Skip to content
Sven Nilsen edited this page Dec 21, 2015 · 11 revisions

This page contains resources and things to be aware of when profiling.

Do not make conclusions from profiling in debug mode

There is approximately a 3-6 speedup difference between debug and release mode.

Performance optimizations in release mode does not improve the performance uniformly across the program, so the bottleneck in debug mode might not be as in release mode.

Confirmation bias

A typical programmer mistake is basing decisions on hypothesis formed prior to testing.

In general, there are more ways a hypothesis can be wrong than there are ways it can be right.

When beliefs are formed prior to testing, it is easy to design tests to confirm the hypothesis, while lacking tests to check for cases that indicate the hypothesis is false.

Example:

Alice believes that drawing triangles clockwise is faster than drawing them counter clockwise. She thinks of a specific use case when clockwise might be faster, and then writes a test to check it. However, she forgot to think of other use cases where counter clockwise might be faster.

Optimize bottlenecks

Profiling is about finding where optimization is most beneficial.

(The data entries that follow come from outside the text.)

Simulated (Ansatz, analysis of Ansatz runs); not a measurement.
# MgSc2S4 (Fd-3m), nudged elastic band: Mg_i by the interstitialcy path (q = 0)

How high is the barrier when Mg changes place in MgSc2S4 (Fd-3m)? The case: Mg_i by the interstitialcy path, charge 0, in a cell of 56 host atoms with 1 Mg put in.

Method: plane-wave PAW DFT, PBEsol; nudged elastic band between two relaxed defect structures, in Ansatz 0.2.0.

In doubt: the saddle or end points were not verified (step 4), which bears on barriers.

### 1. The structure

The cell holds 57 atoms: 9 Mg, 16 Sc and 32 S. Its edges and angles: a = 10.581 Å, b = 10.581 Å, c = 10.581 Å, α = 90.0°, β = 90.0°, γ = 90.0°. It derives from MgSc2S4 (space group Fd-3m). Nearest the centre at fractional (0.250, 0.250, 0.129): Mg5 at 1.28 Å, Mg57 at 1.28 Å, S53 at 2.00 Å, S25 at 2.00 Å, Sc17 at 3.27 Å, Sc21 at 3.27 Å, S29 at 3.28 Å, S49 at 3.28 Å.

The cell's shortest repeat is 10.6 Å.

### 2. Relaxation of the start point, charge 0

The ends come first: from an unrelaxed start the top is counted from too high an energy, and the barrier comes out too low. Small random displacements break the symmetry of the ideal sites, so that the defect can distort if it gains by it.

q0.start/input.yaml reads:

The most essential thing about bottlenecks: Some improvements are order of magnitudes more important than others.

Only because improving X is possible, does not prove that it is the most important thing to do.

Example:

Alice knows that drawing triangles clockwise than counter clockwise might improve performance 50%. However, the 50% is only called once, so the actual improvement is 0.0005% of total time. If Alice used profiling to find the bottleneck first, she could improved performance with 0.05%. Optimizing the bottleneck is 100x more important in this case.

Performance is often not the only goal

Whenever there is a finite amount of multiple resources, a single goal might lead to waste of resources.

Because performance is easy to measure, it is also harder to communicate the importance of other goals.

Examples:

  • Ergonomics
  • Conceptually simple design
  • Finishing within 2 years? 5 years?
  • Cost of brain cycles when maintaining project
  • Portability

Different setup, different performance characteristics

This is a major reason why a single profiling test should NOT be used blindly to make major decisions:

  • Some hardware architectures are faster at certain operations than others
  • Background tasks creating noise when profiling
  • Different operating systems have in-deterministic differences in multi-thread behavior
  • Bugs in graphics drivers
  • Different versions of the Rust compiler
  • In-deterministic application logic

Example:

Alice has a desktop background that changes with an animated transition every 5 minutes. This causes the program to slow down in one case, leading Alice to draw the wrong conclusion about the results.

Benchmark mode

All performance measurements have errors, but this varies depending on the method used.

One of the few reliable ways to test an entire game engine is to run the game loop in "benchmark mode".

The benchmark mode runs the game loop without thread sleeps or user input. If the application logic is deterministic, then two runs of the same program should take approximately same amount of time.

Example:

let mut frames = (0..2000).into_iter();
for e in events.bench_mode(true) {
    if let Some(_) = e.render_args() {
        if frames.next().is_none() { break; }
    }
}

Caveats:

  • Only measures the performance for a specific scene
  • Can only be used when in-deterministic behavior does not influence results

Tools for profiling

OSX: Instruments

Profiling in Rust

hprof is a way to profile in Rust code.

  • Notice that measuring time adds overhead, so this method can be unreliable on fine-tuned profiling data

Analysis

Making decisions based on profiling can be hard, but here are some thumb rules:

  • Changing a single setting and compare cases that are otherwise equal can lead to useful insights
  • There is always an unknown number of factors that affects the results, so don't draw conclusions like "X will always be faster than Y for all cases" when the cases are unknown
  • If behavior is in-deterministic, then "X is faster than Y" can be interpreted as "X is usually faster than Y"
  • Some algorithms can be tested automatically for O(N)

Testing for O(N)

In some cases, you want to know how performance scales with the number of inputs to an algorithm.

This can be done using this spreadsheet.

The method works as following:

  1. Find the coefficient in equation f(x) = a + b * x where x is an action performed repeatedly for N items
  2. If the algorithm is O(N), predict what b should be for another test case and compare

The graph in the spread sheetshows whether the algorithm is above linear or below.

If the prediction is 100%, then the b factor can be used to predict performance for larger N.

Run 3 times, delete slowest one

This technique when sharing data is useful to reduce background noise from other tasks running on the same computer.